Climate Stories Are Everywhere
Why do many news outlets ignore the connections between climate change and the struggle for democracy?

A new solar park and battery storage system goes online in Saxony-Anhalt in Germany in November 2025.
(Jan Woitas / picture alliance via Getty Images)“Protecting the climate and protecting our democracy are inextricably linked,” veteran climate reporter and activist Bill McKibben said last week at a Covering Climate Now press briefing on covering the climate story in 2026. President Donald Trump “is in many ways operating as a political arm of the oil industry,” McKibben added, “and coming to grips with his authoritarian impulse is going to be crucial to ever getting any climate action.”

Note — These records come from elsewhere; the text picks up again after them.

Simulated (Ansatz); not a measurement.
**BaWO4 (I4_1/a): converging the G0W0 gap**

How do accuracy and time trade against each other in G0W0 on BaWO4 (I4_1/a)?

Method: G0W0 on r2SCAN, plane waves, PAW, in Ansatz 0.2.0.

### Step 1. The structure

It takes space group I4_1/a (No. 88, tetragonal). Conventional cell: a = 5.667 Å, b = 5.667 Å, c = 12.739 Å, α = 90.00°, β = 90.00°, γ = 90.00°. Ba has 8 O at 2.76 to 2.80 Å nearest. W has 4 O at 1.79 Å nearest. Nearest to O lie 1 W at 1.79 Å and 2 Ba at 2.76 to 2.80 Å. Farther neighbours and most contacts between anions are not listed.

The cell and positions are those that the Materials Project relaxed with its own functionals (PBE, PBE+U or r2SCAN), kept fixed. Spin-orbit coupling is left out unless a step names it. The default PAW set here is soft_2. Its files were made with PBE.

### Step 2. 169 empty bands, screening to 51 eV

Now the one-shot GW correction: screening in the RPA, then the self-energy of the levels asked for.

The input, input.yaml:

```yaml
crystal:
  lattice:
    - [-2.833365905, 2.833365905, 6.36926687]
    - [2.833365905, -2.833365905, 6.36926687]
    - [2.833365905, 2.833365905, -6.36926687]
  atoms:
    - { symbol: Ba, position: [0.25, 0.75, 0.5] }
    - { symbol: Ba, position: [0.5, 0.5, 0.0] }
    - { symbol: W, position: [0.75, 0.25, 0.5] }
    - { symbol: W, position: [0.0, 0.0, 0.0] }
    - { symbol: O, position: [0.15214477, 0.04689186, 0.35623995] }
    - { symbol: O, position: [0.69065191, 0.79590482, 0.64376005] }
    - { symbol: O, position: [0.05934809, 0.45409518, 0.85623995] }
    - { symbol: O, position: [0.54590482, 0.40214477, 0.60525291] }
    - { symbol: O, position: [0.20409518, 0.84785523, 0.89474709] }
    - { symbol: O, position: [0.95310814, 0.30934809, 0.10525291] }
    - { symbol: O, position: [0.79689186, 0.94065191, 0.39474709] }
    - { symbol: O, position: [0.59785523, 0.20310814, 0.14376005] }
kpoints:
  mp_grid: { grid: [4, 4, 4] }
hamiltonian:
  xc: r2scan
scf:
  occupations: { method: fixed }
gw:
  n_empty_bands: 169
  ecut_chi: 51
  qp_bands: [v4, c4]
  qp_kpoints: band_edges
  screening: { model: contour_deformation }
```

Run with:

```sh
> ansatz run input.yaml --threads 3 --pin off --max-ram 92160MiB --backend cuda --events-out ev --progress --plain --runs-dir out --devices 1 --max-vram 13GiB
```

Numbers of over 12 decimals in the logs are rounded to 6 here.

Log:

The struggle for democracy—in the streets of Minneapolis, Tehran, and beyond—is but one high-profile issue with a strong climate-change connection. Internationally, Greenland, Venezuela, and Iran possess sizable amounts of oil whose burning could push Earth’s climate past catastrophic tipping points. In the United States, the surging cost of electricity produced by coal and gas is shaping up as an issue in congressional elections in November that could either counter or reinforce Trump’s authoritarianism. Yet, despite newsrooms devoting countless airtime hours and column inches to these subjects, climate change is still missing from most news coverage.
McKibben cited Trump’s obsession with Greenland as a perfect example. While most Greenland coverage has focused on the geopolitical and military implications of Trump’s aggression, McKibben said, “the actual strategic asset in play here is a two-mile-thick sheet of ice that, if it melts, will change the lives of every person on planet Earth” by raising sea levels catastrophically.
Meanwhile, developments in Europe and Africa contrast sharply with US behavior, Mohamed Adow, director of the NGO Power Shift Africa, said during the briefing. Africa has become “one of the world’s most important laboratories for climate solutions,” Adow said, though the speed at which change is happening “is often missed” in media coverage. (This excellent Bloomberg Green article is an exception.) “Kenya now generates 95 percent of our electricity from renewables,” he said. “Solar capacity has expanded rapidly in countries such as South Africa, Morocco, and Egypt…. Solar mini-grids in rural Nigeria, Tanzania, and Senegal are bringing reliable electricity to [rural] communities that fossil fuel-based grids have failed to reach for decades.”
The European Union’s imposition of climate tariffs on January 1, 2026, is also an “incredibly important” development, said Fiona Harvey, whose article in The Guardian explained that under the EU’s carbon border adjustment mechanism, “companies selling steel, concrete, and other high-carbon goods into the European Union will have to prove that they comply with low-carbon regulations, or they will face fines.” The tariff is aimed at companies that might “shift their manufacture of those high-carbon goods or services to another [country] that has more lax regulation,” Harvey said, “so you don’t actually get any carbon saving.”
Noting that editors like stories about unexpected developments, McKibben highlighted “the dramatic reduction in the price of clean energy, which is shaking up all of our assumptions…. With solar and wind now providing 90 percent of new generating capacity around the world, there’s nothing alternative about them anymore, and one of the stories we need to tell is that we’re breaking into a new paradigm.”
Editors also need to hear that polls repeatedly show that “people really do care about this stuff,” Harvey said. Our job as journalists, she added, is “to show them that there are constructive ways out of the mess, as well as presenting them with the reality of the mess.”